A dry haircut is exactly what it sounds like: cutting the hair while dry, as opposed to the traditional method of cutting it while it's wet. There are a couple of reasons for this.
"Dry cutting is often used for the detail work of a finished haircut that was cut using the wet technique," Conan told POPSUGAR. "Dry cutting is great for providing additional texturizing and fine-tuning post-blowout when the actual shape and fall pattern are visible." When performed with a razor, it can give your hair a soft finish on the ends.
Certain hairstyles and types lend themselves to a dry cut as well, because the technique allows the stylist to see the natural movement and shape of the hair. "This is especially important if you have a natural curl texture or added color dimension,"said Conan. "Some stylists prefer to complete the full haircut in this technique, especially on thicker or curly textures."
Dry Cuts on Curly, Textured Hair
Curly hair tends to lose its shape when wet, which is exactly why a dry cut is beneficial for this hair type. "With dry cutting, your stylist can enhance your curls and reduce bulk by cutting hair as each curl section falls," said Conan. "Instead of taking traditional sections like with wet cutting, your stylist will grab curl sections that live together and cut them as one piece."
This reduces the chances of an uneven curl pattern if your hair dries unevenly. Conan also explained that this technique helps the style hold its shape as it grows out and therefore, makes the haircut last longer.
Dry Cuts on Thick Hair
The number-one complaint that usually comes with thick hair is the weight; a dry cut can help address that. "Your stylist can remove interior bulk and create a reduced shape without needing to add a lot of visible layers," said Conan. "This can also be done wet, however, when done dry, it allows the sections to be softer and fall more strategically."

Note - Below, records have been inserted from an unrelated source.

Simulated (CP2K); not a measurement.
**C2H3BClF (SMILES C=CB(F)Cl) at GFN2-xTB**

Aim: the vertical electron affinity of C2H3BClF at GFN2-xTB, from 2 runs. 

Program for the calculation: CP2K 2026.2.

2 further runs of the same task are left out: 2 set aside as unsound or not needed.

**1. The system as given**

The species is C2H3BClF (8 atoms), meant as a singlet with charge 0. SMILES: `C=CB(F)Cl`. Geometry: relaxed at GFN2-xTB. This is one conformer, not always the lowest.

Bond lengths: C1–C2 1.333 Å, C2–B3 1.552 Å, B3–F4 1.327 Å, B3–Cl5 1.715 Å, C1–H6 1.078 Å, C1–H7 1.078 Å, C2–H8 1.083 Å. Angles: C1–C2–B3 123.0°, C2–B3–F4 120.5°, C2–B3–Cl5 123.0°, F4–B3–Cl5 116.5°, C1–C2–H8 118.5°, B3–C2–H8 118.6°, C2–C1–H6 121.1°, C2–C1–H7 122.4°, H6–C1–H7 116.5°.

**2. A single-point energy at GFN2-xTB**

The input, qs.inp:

Dry Cuts on Fine or Thin Hair
For someone not looking to remove bulk like those with fine or thin hair, a dry cut can still help add texture to your ends. "Fine/thin hair easily shows cutting lines and can lose much-needed density throughout the bottom if over-texturized," said Conan." Using a dry cutting technique allows your stylist to section and texturize based on how hair lays and where shaping is needed most." It's harder to see where texture is needed when hair is wet.
Conan recommends combining the two for thin hair — a wet cut to form a baseline and a dry cut for adding detail and enhancing texture.